Parker hired as PC football coach

By Staff
Kim West
PHIL CAMPBELL – Hazlewood assistant football coach Michael Parker was hired Thursday to fill the head coaching vacancy at Phil Campbell left by Kelly Kiser, who resigned last fall after 10 seasons.
The Bobcats made the playoffs in 2005 and advanced to the state quarterfinals in 2000 and 2001 under Kiser, a former Phil Campbell quarterback, but they finished 0-10 for the first time in school history last year.
Parker, who helped guided the 12-1 Golden Bears to the Class 1A quarterfinals last season, has also coached at East Lawrence, Lawrence County and Speake.

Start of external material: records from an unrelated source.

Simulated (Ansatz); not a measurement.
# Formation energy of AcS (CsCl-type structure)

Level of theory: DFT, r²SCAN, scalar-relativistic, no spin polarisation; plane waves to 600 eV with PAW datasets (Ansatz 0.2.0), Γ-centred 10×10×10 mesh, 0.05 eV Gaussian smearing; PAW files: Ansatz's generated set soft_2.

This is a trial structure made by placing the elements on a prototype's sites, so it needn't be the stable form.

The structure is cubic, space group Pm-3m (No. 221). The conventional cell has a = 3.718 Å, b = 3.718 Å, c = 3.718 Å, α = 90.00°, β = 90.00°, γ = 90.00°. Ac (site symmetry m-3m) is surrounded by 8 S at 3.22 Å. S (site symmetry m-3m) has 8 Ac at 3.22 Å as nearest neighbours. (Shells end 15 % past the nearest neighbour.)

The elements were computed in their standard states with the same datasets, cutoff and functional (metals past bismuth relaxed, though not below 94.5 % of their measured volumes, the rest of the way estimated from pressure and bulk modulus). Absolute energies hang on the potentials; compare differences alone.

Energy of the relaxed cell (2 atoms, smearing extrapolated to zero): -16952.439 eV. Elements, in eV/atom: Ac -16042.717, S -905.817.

"I'm proud to be a Phil Campbell Bobcat," said Parker, a 1989 Hatton High School graduate. "I've been coaching for 12 years, and I love the game of football and turning out better young men."
Approximately 65 varsity and junior varsity players, including 11 rising seniors, gathered in the school auditorium Monday afternoon to meet their new coach for the first time.
"I've been in this situation before at Speake, which went 0-10 the season before I started. We went 4-6 my first season and then made the state playoffs with a 7-3 record the following year," said Parker. "People have told me this job will be a challenge, but I love challenges.
"I want the players to be excited about Phil Campbell football – we're going to have fun but we're going to work hard and hit the weight room."
Last season Phil Campbell fielded a junior high team with seventh and eighth-graders while freshman played on the varsity squad. Parker will play a junior varsity squad with seventh through ninth graders and a varsity team with a mixture of freshman through seniors.
"I would like us to have 35-40 kids on the varsity, and ninth graders will play on the junior varsity. If you're a ninth grader and can play varsity, then you will play," Parker said. "I'm going to try and get my players to play basketball because I think it will improve their footwork, and coach (Gary) Odom encourages his basketball players to play both baseball and football."
He also discussed his weightlifting program, which will run four days per week and individually track players' repetitions and maxes in six-week intervals and is based on the University of Nebraska conditioning program.
"I want them to work hard in the weight room and stay in there because not only will they get stronger, they will also gain confidence," said Parker. "We can't go in there and play with this program – you have to be serious and disciplined."
Phil Campbell, which will compete this fall in Class 2A, Region 8 with Red Bay, Hatton, Clements, Tanner, Westminster Christian and Lexington, finished 0-7 in the region in 2007. The Bobcats averaged 14.8 points on offense, including a season-high 28 points against Hatton, while allowing 42.2 points per game.
Parker said he will need to evaluate the players but wants to install the veer offense, a high-scoring type of option attack that utilizes misdirection and precision and can be adjusted according to the type of players available.
"I want to run the double-wing veer attack, and I try to run it out of different formations. It's a ball-control offense that's pretty versatile," said Parker. "I'm going to have to wait and see what kind of athletes I have before I decide how we're going to run the offense. For the veer you have to have two good running backs – this is not a 4-yards-and-a-cloud-of-dust type of offense. Every time I've run this offense, we've averaged 31 points per game."
The search committee, comprised of three parents, Odom and Donald Borden, interviewed six candidates and recommended Parker to Franklin County Schools superintendent Bill Moss.
"We interviewed six good applicants for this job," said Moss. "We had a committee of three parents, the assistant principal at Phil Campbell and the board member for that district, and (Parker) was the name they came back to me with.
"I think he will be a good person for the job, and he's ready to go."
Parker said he was attracted to the tradition and community support at Phil Campbell.
"I've always heard there are good people in Phil Campbell, and that the kids here love the game of football," said Parker, who lives in Hatton and has a daughter, 14, and son, 10, with wife Tracy, a teacher at Lawrence County. "They've had a run of bad luck lately, and I think we can turn it around. There have been other jobs that came open that weren't the right situation but I think this is the right place for me."